The naivety of the UCP plan is exposed every time a UCP member tries to defend it. When MLA Devin Dreeshen attended the Delburne council meeting in February, his answer to Surrey’s soaring costs, “they sure negotiated a bad deal!” His answer to recruitment—“to have a kid in Delburne want to be a cop and come back to Delburne to be a cop is good community policing.”
For those of us old enough to remember town police, Dreeshen’s comments were horrifying.
Two significant issues in policing are curtailing natural biases, and the temptation of corruption. Town cops were notorious for not giving tickets to violators who were family, friends and those in power.
I would argue, Mr. Dreeshen, the worst policeman ever, is a ‘local boy’ in his ‘local community’.

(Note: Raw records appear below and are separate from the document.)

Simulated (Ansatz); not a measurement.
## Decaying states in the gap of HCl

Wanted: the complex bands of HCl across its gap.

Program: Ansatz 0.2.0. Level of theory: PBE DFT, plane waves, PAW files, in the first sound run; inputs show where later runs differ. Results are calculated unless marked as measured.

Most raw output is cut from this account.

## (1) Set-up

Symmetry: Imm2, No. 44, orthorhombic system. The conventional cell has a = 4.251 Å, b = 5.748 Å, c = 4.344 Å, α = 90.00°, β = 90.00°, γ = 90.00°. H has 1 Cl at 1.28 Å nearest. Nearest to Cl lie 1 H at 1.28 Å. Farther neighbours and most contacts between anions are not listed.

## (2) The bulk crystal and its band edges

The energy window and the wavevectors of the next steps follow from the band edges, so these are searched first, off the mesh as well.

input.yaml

Shandro’s biggest insult to municipalities however, was this statement. “This (provincial police force) is a far better bargain than the federal model, which will require municipalities to pay a larger share of policing costs in the coming years”. Stop playing municipal leaders as dumb, Mr. Shandro.
Small towns and rural communities with populations under 5,000 previously did not pay any policing costs until the UCP government unilaterally decided to download RCMP policing costs onto them. Ten per cent of total cost was added in 2020 and by 2023, it will be 30 per cent—your government’s decision, Mr. Shandro, not the RCMP’s.
As well, municipalities were instructed by government employees to bury these costs under Protective Services and not put it on a separate budget line. A crass attempt to hide the truth from rural ratepayers.
Not one of the eight candidates running to become the next Premier have said they would reverse the decree that a provincial police force replace the RCMP. The UCP government, with or without Kenney, is relentless in installing a provincial police force regardless of what the grass roots want. It begs the question, why?